Issue with ES 6.8 supporting _all field within index created in ES 5.6

Hello,

In production, we use Elasticsearch to index our data for search related purposes. To interact with our current ES 5.6 cluster, we use the Java transport client. We are in the process of preparing for an upgrade from ES 5.6 to ES 6.8. We plan on switching to the Java high level REST client as part of this process.

According to the ES reference manual, each major version of ES should be able to read and support indices created within its same major version or one prior. So, if I understand this correctly, a cluster of nodes running ES 6.8 should be able to read and support indices created in any minor version of ES 6.x as well as any minor version of ES 5.x. If this is true, then ES 6.8 should have no problem reading and supporting our indices created with ES 5.6.

So far, this has been true except for when it comes to searches against the _all field. We understand that the _all field is deprecated and that we will be unable to create new indices in ES 6.x with this field enabled or referenced in any form. However, if we simply remove our usage of the _all field in one fell swoop and switch over to our own special catch all field that we write to through the use of the new copy_to parameter, then this means that all users would be forced to reindex before searches that utilize the new catch all field are successful. If we do not enforce a rebuild in this case, then users would be making searches against an old index (one created in 5.6) that does not yet have knowledge of the new catch all field.

For example, let's assume that we have an index built in ES 5.6 that has the _all field enabled and used. Searches made against this index that specify usage of the _all field will be successful. Now, let's assume that we upgrade to ES 6.8 and release a new version of our code where searches are made against the index specifying the usage of our new catch all field. Well, until we reindex the index built during 5.6 so that it has knowledge of the new catch all field, these searches will fail.

As a result, what we would like to do is have a transition period where we temporarily still search against the _all field in ES 6.8 until all indexes are rebuilt without the _all field, thus eliminating the need for it. However, during our testing of executing searches against ES 6.8 that specify the _all field as the target field for querying against, we are seeing inconsistent behavior when compared to how the same searches worked in ES 5.6.

These issues are specifically around usages of the wildcard operator, *, within the query strings that are targeting the _all field.
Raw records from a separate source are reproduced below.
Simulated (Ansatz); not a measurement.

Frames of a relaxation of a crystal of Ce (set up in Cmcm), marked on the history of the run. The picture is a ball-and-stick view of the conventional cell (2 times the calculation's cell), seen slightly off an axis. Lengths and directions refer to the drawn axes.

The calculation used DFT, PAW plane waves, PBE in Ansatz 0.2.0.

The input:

For example, the following query string search payload against the _all field for an index in ES 5.6 expectedly gives us all documents that have any string that ends with "super" that is part of the _all field:

GET index/_search
{
    "query": {
        "query_string" : {
            "query" : "*super",
            "default_field" : "_all",
            "fields" : [ ],
            "use_dis_max" : true,
            "tie_breaker" : 0.0,
            "default_operator" : "or",
            "auto_generate_phrase_queries" : false,
            "max_determinized_states" : 10000,
            "enable_position_increments" : true,
            "fuzziness" : "AUTO",
            "fuzzy_prefix_length" : 0,
            "fuzzy_max_expansions" : 50,
            "phrase_slop" : 0,
            "escape" : false,
            "split_on_whitespace" : true,
            "boost" : 1.0
        }
    }
}

While the same query string search payload (adjusted for unrelated deprecated parameters) against the _all field for the same index that is now running in ES 6.8 instead gives us every single document in the index as if it makes no attempt to see if super is in the _all field:

GET index/_search
{
    "query": {
        "query_string" : {
            "query" : "*super",
            "default_field" : "_all",
            "fields" : [ ],
            "type" : "best_fields",
            "default_operator" : "or",
            "max_determinized_states" : 10000,
            "enable_position_increments" : true,
            "fuzziness" : "AUTO",
            "fuzzy_prefix_length" : 0,
            "fuzzy_max_expansions" : 50,
            "phrase_slop" : 0,
            "escape" : false,
            "auto_generate_synonyms_phrase_query" : true,
            "fuzzy_transpositions" : true,
            "boost" : 1.0
        }
    }
}

It's almost as if the query string "*super" is now being tokenized at some point to be separated into "*" and "super", thus giving back every single document in the index rather than only those that have a string that in some way ends with super in the _all field.

So, my question is, what has changed to cause this behavior when searching against the _all field? Are wildcard operators now treated/tokenized differently? Is this a known bug?

This is an issue whether or not the _all field is specified as the default_field or in the "fields":[] collection. Interestingly, putting the * operator at the end does not result in the same behavior. It's as if the * is ignored in this case.

Additionally, the wildcard operator, *, when used in queries against all other fields besides the _all field seems to work as expected. It is only when we have a * in the query string for a query against the _all field that we start to get unexpected results. i.e. every document in the index

Thank you for your time and any help

Evan

This topic was automatically closed 28 days after the last reply. New replies are no longer allowed.